18 May 2007
TYPO Berlin Night - Helvetica Film
The first screening in Germany of the movie Helvetica will take place as the concluding highlight of this year’s TYPO Berlin. With this we celebrate the 50th anniversary of a typeface that has become a worldwide success.
About the Film
Helvetica is a feature-length independent film about typography, graphic design and global visual culture. It looks at the proliferation of one typeface (which will celebrate its 50th birthday in 2007) as part of a larger conversation about the way type affects our lives. The film is an exploration of urban spaces in major cities and the type that inhabits them, and a fluid discussion with renowned designers about their work, the creative process, and the choices and aesthetics behind their use of type.

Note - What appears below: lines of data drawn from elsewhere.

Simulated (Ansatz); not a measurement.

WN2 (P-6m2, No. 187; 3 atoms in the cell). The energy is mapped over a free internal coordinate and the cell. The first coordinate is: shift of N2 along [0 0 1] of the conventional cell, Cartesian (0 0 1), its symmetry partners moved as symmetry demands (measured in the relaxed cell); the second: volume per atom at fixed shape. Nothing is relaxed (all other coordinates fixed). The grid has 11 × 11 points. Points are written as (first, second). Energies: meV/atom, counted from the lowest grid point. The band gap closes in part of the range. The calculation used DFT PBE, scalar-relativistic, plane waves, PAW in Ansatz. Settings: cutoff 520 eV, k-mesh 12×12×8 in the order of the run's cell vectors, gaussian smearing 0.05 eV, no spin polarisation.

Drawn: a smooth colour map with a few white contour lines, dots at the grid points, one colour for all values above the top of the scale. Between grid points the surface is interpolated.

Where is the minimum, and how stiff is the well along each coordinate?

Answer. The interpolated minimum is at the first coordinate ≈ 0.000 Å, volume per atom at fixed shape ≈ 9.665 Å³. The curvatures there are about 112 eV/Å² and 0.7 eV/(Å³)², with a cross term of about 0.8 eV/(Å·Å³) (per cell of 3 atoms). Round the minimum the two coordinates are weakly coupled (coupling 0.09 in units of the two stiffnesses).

Helvetica encompasses the worlds of design, advertising, psychology, and communication, and invites us to take a second look at the thousands of words we see every day.
About the Typeface
Helvetica was developed by Max Miedinger with Eduard Hoffmann in 1957 for the Haas Type Foundry in Münchenstein, Switzerland. In the late 1950s, the European design world saw a revival of older sans-serif typefaces such as the German face Akzidenz Grotesk. Haas' director Hoffmann commissioned Miedinger, a former employee and freelance designer, to draw an updated sans-serif typeface to add to their line. The result was called Neue Haas Grotesk, but its name was later changed to Helvetica, derived from Helvetia, the Latin name for Switzerland, when Haas' German parent companies Stempel and Linotype began marketing the font internationally in 1961.